Brian. Can u tell me how. Been having some kind of issues here. Also think my router
it sick. Have a new one on way. Buffalo wzr-600dhp running dd-wrt latest .. Non beta..
73 jerry
On Apr 29, 2014 1:34 PM, Brian Kantor <Brian(a)UCSD.Edu> wrote:
(Please trim inclusions from previous messages)
_______________________________________________
You should check to make sure that you have the 'chargen' service
disabled on your hosts, and block it in your routers if you can.
I've already contacted the people whose system was involved in this attack.
- Brian
----- Forwarded message -----
Subject: Exploitable chargen service used for an attack: 44.x.x.x.
It appears that a public "chargen" service on your network, running
on IP address 44.x.x.x, participated in a large-scale attack against a
customer of ours today, generating large UDP responses to spoofed probes
that claimed to be from the attack target.

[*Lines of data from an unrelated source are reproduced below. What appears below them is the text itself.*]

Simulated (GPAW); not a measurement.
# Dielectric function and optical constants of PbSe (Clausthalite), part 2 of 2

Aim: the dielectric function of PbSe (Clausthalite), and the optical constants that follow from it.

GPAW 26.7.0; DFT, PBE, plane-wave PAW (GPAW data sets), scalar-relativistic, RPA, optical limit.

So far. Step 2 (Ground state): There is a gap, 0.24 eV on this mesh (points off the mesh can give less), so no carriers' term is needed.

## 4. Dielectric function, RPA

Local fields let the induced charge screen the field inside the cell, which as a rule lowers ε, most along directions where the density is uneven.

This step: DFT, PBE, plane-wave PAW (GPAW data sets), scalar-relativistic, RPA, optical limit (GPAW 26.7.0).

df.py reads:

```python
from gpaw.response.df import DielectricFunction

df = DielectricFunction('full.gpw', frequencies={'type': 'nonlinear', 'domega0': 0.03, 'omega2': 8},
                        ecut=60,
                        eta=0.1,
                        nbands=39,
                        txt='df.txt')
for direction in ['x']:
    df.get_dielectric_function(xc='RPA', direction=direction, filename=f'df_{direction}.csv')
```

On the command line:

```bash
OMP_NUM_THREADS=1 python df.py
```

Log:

chargen is an old testing service that generates large quantities of
traffic with only a small request required. It is commonly enabled by
default on old printers and other connected appliances, but it has no
useful purpose over the open internet.
Please block UDP port 19 (inbound and outbound) at your network
edge, as this should stop these chargen attacks without blocking
legitimate traffic. If the endpoint device that generated this traffic
is configurable, please further investigate whether it is running a
chargen service (and disable it, if so) -- commonly exploited devices
include Cisco hardware that has "udp small servers" mistakenly enabled,
old printers, old UNIX boxes with "chargen" running under inetd, and
Windows boxes with the "Simple TCP/IP services" package installed. Also,
it is worth checking if it is a machine that has been compromised, as
some malware directly generates port 19 traffic, simulating chargen,
and in this way masks its presence.
If you are an ISP, please also look at your network configuration and
make sure that you do not allow spoofed traffic (that pretends to be from
external IP addresses) to leave the network. Hosts that allow spoofed
traffic make possible this type of attack.